These movies also demonstrate a critical flaw in our perception of this beloved statue. As with many things near and dear to us, we've made Lady Liberty much larger than life.
Don't believe us? Google "Statue of Liberty smaller than I expected" to see what we mean. We simply can't handle the idea that the statue isn't that impressive in reality, and rely on the holy media data-mongers to shield us from the truth. It's already on record that, in the movie Cloverfield, they actually increased the size of her head by 50 percent because people were miffed by her unassuming presence.
Another great example is the cover of Escape From New York.

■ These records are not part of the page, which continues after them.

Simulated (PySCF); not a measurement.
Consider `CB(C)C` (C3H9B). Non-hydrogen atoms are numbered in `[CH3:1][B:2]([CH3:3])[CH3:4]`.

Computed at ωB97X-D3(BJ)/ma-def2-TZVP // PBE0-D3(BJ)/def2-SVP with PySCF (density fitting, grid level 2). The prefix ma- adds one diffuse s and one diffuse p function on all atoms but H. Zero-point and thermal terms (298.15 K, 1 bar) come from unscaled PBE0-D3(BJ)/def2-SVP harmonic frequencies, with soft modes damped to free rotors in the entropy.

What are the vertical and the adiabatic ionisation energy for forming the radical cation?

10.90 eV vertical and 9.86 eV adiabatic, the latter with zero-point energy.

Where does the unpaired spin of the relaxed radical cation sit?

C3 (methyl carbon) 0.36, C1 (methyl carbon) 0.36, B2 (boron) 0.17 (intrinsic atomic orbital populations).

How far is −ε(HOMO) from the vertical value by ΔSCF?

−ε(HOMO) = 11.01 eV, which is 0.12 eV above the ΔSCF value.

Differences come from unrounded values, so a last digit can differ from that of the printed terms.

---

Whoa, that does look like 1997!
Look how tiny the people in the background are compared to the enormous, blank-eyed face of the Lady. Based on the scale, you'd think the head was at least 70 feet tall and that the gargantuan statue towers over our fair city, twice as tall as the tallest skyscrapers. In fact, the head is only a measly 17 feet and change. If they'd drawn it correctly on the poster, you barely would have been able to see it past Kurt Russel's surly mug. Head taller than a brownstone? Try smaller than your average traffic light. The free-throw line on an NBA court is 15 feet from the hoop.
Full disclosure: this is not actual NBA footage.
There are countless professional athletes on this planet right now who, with enough of a running start, could just jump right over that dour face without so much as grazing a sole against her stony forehead. It's not as impressive as you're imagining it to be. The entirety of New York City promises you this.